Updated on 2025-08-18 GMT+08:00

Viewing Training Job Details

  1. Log in to the ModelArts console.
  2. In the navigation pane, choose Model Training > Training Jobs.

    In the job list, click Export to export training job details in a certain time range as an Excel file. A maximum of 200 rows of data can be exported.

    In the search box above the training job list, filter jobs by attributes like status, mode, type, or priority.

  3. In the training job list, click the target job name to switch to the training job details page.
  4. On the left of the training job details page, view basic job settings and algorithm parameters.
    • Basic job settings
      Table 1 Basic job settings

      Parameter

      Description

      Job ID

      Unique ID of the training job.

      Status

      Status of the training job.

      Created

      Time when the training job is created.

      Duration

      Duration of a training job, which is the total duration of Kubernetes resources in the entire lifecycle of a training job.

      Retries

      Number of times that the training job automatically restarts upon a fault. This parameter is only available when Auto Restart is enabled during training job creation.

      Number of restarts/Maximum number of restarts is displayed here.

      Description

      Description of the training job.

      You can click the edit icon to update the description of a training job.

      Job Priority

      Priority of the training job.

      Preemption

      This parameter is only displayed when Preemption is enabled when you create the training job.

    • Algorithm parameters
      Table 2 Algorithm parameters

      Parameter

      Description

      Algorithm Name

      Algorithm used in the training job. You can click the algorithm name to go to the algorithm details page.

      Preset images

      Preset image used by the training job This parameter is available only for training jobs created using a preset image.

      Custom image

      Custom image used by the training job. This parameter is available only for training jobs created using a custom image.

      Code Directory

      OBS path to the code directory of the training job.

      You can click Edit Code on the right to edit the training script code in OBS Online Editor. OBS Online Editor is not available for a training job in the Pending, Creating, or Running status.

      NOTE:

      This parameter is not supported when you use a subscribed algorithm to create a training job.

      Boot File

      Location where the training boot file is stored.

      NOTE:

      This parameter is not supported when you use a subscribed algorithm to create a training job.

      User ID

      ID of the user who runs the container.

      Local Code Directory

      Path to the training code in the training container.

      Work Directory

      Path to the training boot file in the training container.

      Compute Nodes

      Number of instances for the training job.

      Dedicated resource pool

      Dedicated resource pool information. This parameter is available only when a training job uses a dedicated resource pool.

      Compute Node ID

      Names and IP addresses of the compute nodes used by the training job. This parameter is only displayed when the training job uses a dedicated resource pool.

      Specifications

      Instance specifications used by the training job. This parameter is only displayed when the training job does not use custom specifications of a dedicated resource pool.

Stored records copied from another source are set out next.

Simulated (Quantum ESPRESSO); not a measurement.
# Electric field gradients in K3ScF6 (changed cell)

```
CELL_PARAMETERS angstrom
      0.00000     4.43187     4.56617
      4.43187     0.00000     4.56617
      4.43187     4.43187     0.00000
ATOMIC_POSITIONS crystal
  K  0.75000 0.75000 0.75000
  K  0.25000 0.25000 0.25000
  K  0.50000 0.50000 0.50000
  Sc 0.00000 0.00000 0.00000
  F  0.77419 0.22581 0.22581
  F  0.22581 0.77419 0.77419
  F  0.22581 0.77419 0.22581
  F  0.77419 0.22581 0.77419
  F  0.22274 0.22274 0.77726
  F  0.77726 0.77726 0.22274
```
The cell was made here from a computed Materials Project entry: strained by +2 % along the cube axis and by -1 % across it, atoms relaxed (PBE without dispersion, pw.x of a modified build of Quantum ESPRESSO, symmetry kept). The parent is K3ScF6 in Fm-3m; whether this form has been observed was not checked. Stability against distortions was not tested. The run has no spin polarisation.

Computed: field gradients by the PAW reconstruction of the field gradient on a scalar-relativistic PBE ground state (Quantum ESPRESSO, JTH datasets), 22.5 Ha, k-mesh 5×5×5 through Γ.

      This parameter shows the instance specifications for the training job, both allocated to the training containers and chosen during job creation. The actual resources used are usually less than those chosen at job creation. This happens because the job's internal containers use some resources. These containers help run the training job smoothly.

      Customized Specifications

      Instance specifications used by the training job. This parameter is only displayed when the training job uses custom specifications of a dedicated resource pool.

      This parameter shows the custom resource and instance specifications selected for the training job.

      Input > Input Path

      OBS path where the input data is stored.

      Input > Parameter Name

      Input path parameter specified in the algorithm code.

      Input > Obtained from

      Method of obtaining the training job input.

      Input > Local Path (Training Parameter Value)

      Path for storing the input data in the ModelArts backend container. After the training is started, ModelArts downloads the data stored in OBS to the backend container.

      Output > Output Path

      OBS path where the output data is stored.

      Output > Parameter Name

      Output path parameter specified in the algorithm code.

      Output > Obtained from

      Method of obtaining the training job output.

      Output > Local Path (Training Parameter Value)

      Path for storing the output data in the ModelArts backend container.

      Hyperparameter

      Hyperparameters used in the training job.

      Environment Variable

      Environment variables for the training job.

  5. On the training details page, manage event notifications of the training job.
    • Event notifications cannot be configured for training jobs in the Completed, Failed, Abnormal, or Terminated state.
    • To set up event notifications, you need permission to view jobs.
    • Only the updated training status is notified for modification events.

    After event notification is enabled, you will be notified of a specific event, such as a job status change or suspected suspension, through an SMS message or email. Notifications will be billed based on SMN pricing. For details, see Billing.

    • If event notification has been enabled for a training job, you can click next to Enabled to modify or disable event notification.
      Figure 1 Modifying event notification
    • If event notification has not been enabled for a training job, you can click next to Disabled to enable event notification.
      Figure 2 Configuring event notification
    Table 3 Event notification parameters

    Parameter

    Description

    Topic

    Topic name of event notification. You can select a topic from the drop-down list or click Create now to create a topic on the SMN console.

    NOTE:

    You can create a topic on the SMN console, add a subscription to it, and confirm the subscription status. Once these steps are completed, you will be notified of the event.

    Event

    Select events you want to subscribe to. Examples: JobStarted, JobCompleted, JobFailed, JobTerminated, and JobHanged.

    NOTE:

    Only training jobs using GPUs or NPUs support JobHanged events.